Parallel search

Ed Gilbert · Post by **Ed Gilbert** » Wed Jan 30, 2008 18:19

I have a multi-threaded parallel search working in Kingsrow, and would like to compare notes with others that have tried this. Gerard and Feike, I think you also have parallel search implemented, and Bert I know is working on it but not sure if it is fully functional yet. Today I ran some tests on an Intel dual core E6700 comparing node counts, search speed in nodes/sec, and time to depth between a single-threaded search and a parallel search. The tests were a suite of 67 test positions taken from a game. Comparing the averages of searches of these positions, I find the ratios of (2-threads/1-thread) are:

Speed (nodes/sec): 1.76
Time to same depth: 0.62
Node counts: 1.09

I really have no idea if these results are reasonable, or if I should be able to get a lot closer to 2x in speed and 0.5x in time to depth. How do these compare with other parallel search engines?

-- Ed

BertTuyt · Post by **BertTuyt** » Wed Jan 30, 2008 21:12

Ed, I am working also on parallel (64bit) search on my Quad Q6600.
My algorithm in the end would be scalable to any number of processor (so 2, 4, 8 ,16).

I think it is good to define a test-suit with positions to compare results.
As i have a work-overload in February, I think my parallel implementation is finished tested and debugged in March.

If you could sent me the test-set it would already be helpful.
The speed increase, i guess, is also dependant on the search-depth. So did you search to a specific depth (for example 15 ply), or do we need to define a test search-depth for these positions.

Although i don't have any numbers to compare, your results look quite good to me.

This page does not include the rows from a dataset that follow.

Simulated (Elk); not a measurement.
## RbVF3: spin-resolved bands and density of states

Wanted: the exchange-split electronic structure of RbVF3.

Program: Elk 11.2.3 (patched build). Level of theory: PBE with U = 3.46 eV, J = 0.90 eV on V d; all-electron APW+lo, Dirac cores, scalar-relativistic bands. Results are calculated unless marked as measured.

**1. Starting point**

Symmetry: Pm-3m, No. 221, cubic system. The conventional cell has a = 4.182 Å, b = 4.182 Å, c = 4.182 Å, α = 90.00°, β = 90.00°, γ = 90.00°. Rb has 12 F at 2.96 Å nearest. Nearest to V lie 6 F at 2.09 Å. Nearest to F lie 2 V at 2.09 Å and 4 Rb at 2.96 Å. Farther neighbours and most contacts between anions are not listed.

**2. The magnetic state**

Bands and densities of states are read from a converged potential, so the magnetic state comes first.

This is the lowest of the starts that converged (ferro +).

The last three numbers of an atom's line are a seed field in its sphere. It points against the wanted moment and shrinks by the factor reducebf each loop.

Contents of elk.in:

By the way i know that Michel Grimminck (Dragon), also has implemented a parallel search in his engine (even in 64bit, but im not 100% sure).

Bert

Ed Gilbert · Post by **Ed Gilbert** » Thu Jan 31, 2008 01:52

Bert, I can send you the test positions, but I don't think there is anything special about them. I just wanted to have enough of them to get a good average, because there is some variation in the ratio of parallel/single search times. I also see about the same ratios regardless of the depth or time of search. I chose a nominal search time of 10 seconds for the test positions, and the search depths varied from 15 to 21 ply, but I made sure to compare the statistics at the same search depths for parallel vs. single for each position. I wrote a little test driver to run these tests and gather the results automatically, so that I can easily run it many times and try tuning the parallel search parameters for better performance. With only 2 cores there are not that many parameters to tune. When I can try this on a quad core there will be a few more settings to play with.

-- Ed

TAILLE · Post by **TAILLE** » Fri Feb 01, 2008 21:54

Ed Gilbert wrote:I have a multi-threaded parallel search working in Kingsrow, and would like to compare notes with others that have tried this. Gerard and Feike, I think you also have parallel search implemented, and Bert I know is working on it but not sure if it is fully functional yet. Today I ran some tests on an Intel dual core E6700 comparing node counts, search speed in nodes/sec, and time to depth between a single-threaded search and a parallel search. The tests were a suite of 67 test positions taken from a game. Comparing the averages of searches of these positions, I find the ratios of (2-threads/1-thread) are:

Speed (nodes/sec): 1.76
Time to same depth: 0.62
Node counts: 1.09

I really have no idea if these results are reasonable, or if I should be able to get a lot closer to 2x in speed and 0.5x in time to depth. How do these compare with other parallel search engines?

-- Ed

Yes I have implemented a 2 treaded parallel search in order to take advantage of my CORE 2 DUO T7200 processor (only a 32bits processor).
The only figure I have concernes the speed ratio : 1.81
But it is important to note that this ratio is correct only in the beginning and in the middle of the game.
When Damy begins to use the disk endgame database I have to discover some new ideas because the two processors are always waiting for the disk and I gain nothing with my current algorithm.
Gérard

Ed Gilbert · Post by **Ed Gilbert** » Sat Feb 02, 2008 14:37

Gerard, your results are similar to mine. I also see that the ratios drop when hitting the endgame databases hard. The problem is that my endgame db caching code cannot be re-entrant, so it has to be protected with a mutual exclusion primitive. Yours is probably the same. I have an idea for solving this problem, but it adds some complications. When a lookup of an endgame position occurs, the cache buffer is checked first, and normally the position is found in cache and the result can be returned quickly. A cache miss occurs only once for every few hundred lookups. But a miss means that a new block must be loaded from disk, which takes milliseconds, and all the while the other threads are blocked from doing lookups. I think the problem can be solved this way: when a cache miss occurs, release the mutual exclusion primitive, and read the new data from the file into a local buffer. Then acquire the exclusion primitive, copy the data block into the cache, and finish the lookup. In this way other threads can do lookups while the file I/O is taking place. The complication is that file handles cannot be shared by multiple threads, so each one has to have its own file handles. My database currently has 110 data files, so I will need 440 open file handles to work with a 4-core processor.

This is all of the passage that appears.